Behaviors of default initialization on struct fields

Question

When code is written like that:

#include <iostream>

using namespace std;

struct ID {
    char *name;
    int age;
};

int main() {
    ID a;

    cout << (long)(a.name) << endl;
    cout << a.age << endl;
    // cout << (a.name == nullptr) << endl;

    return 0;
}

The result is:

0
0

However, when it's written like that:

#include <iostream>

using namespace std;

struct ID {
    char *name;
    int age;
};

int main() {
    ID a;

    cout << (long)(a.name) << endl;
    cout << a.age << endl;
    cout << (a.name == nullptr) << endl;

    return 0;
}

The result seem strange:

140735032148552
1545300144
0

How could these 2 versions vary greatly?

Answer 1

I found the answer myself. Thank you! Pileborg, Daniel and pstanisz. Your answer and comments are of great help to me.

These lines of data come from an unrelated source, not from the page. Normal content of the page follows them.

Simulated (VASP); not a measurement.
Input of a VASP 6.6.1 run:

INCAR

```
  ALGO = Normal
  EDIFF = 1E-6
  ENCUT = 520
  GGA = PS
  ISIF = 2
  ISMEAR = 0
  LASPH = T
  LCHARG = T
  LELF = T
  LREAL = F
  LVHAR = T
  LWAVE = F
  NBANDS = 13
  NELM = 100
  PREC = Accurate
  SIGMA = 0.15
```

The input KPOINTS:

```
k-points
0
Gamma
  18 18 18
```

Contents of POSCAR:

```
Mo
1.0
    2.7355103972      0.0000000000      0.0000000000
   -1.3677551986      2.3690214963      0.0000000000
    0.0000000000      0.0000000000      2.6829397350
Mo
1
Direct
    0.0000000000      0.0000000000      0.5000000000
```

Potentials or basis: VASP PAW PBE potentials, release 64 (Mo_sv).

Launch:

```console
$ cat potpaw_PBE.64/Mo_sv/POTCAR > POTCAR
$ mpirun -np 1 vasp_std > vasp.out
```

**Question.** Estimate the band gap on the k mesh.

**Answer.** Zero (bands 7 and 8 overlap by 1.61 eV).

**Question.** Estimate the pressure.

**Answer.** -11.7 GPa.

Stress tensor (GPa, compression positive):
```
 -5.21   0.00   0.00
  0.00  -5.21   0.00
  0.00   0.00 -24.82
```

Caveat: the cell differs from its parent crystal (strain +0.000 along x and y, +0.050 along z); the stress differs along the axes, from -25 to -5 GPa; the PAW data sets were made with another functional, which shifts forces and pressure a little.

My confusion came from a paragraph in "C++ Primer". In case anybody else has the same confusion, I write my understanding here.

Original word:

Under the new standard, we can supply an in-class initializer for a data member. When we create objects, the in-class initializers will be used to initialize the data members. Members without an initializer are default initialized (§ 2.2.1, p. 43). Thus, when we define Sales_data objects, units_sold and revenue will be initialized to 0, and bookNo will be initialized to the empty string.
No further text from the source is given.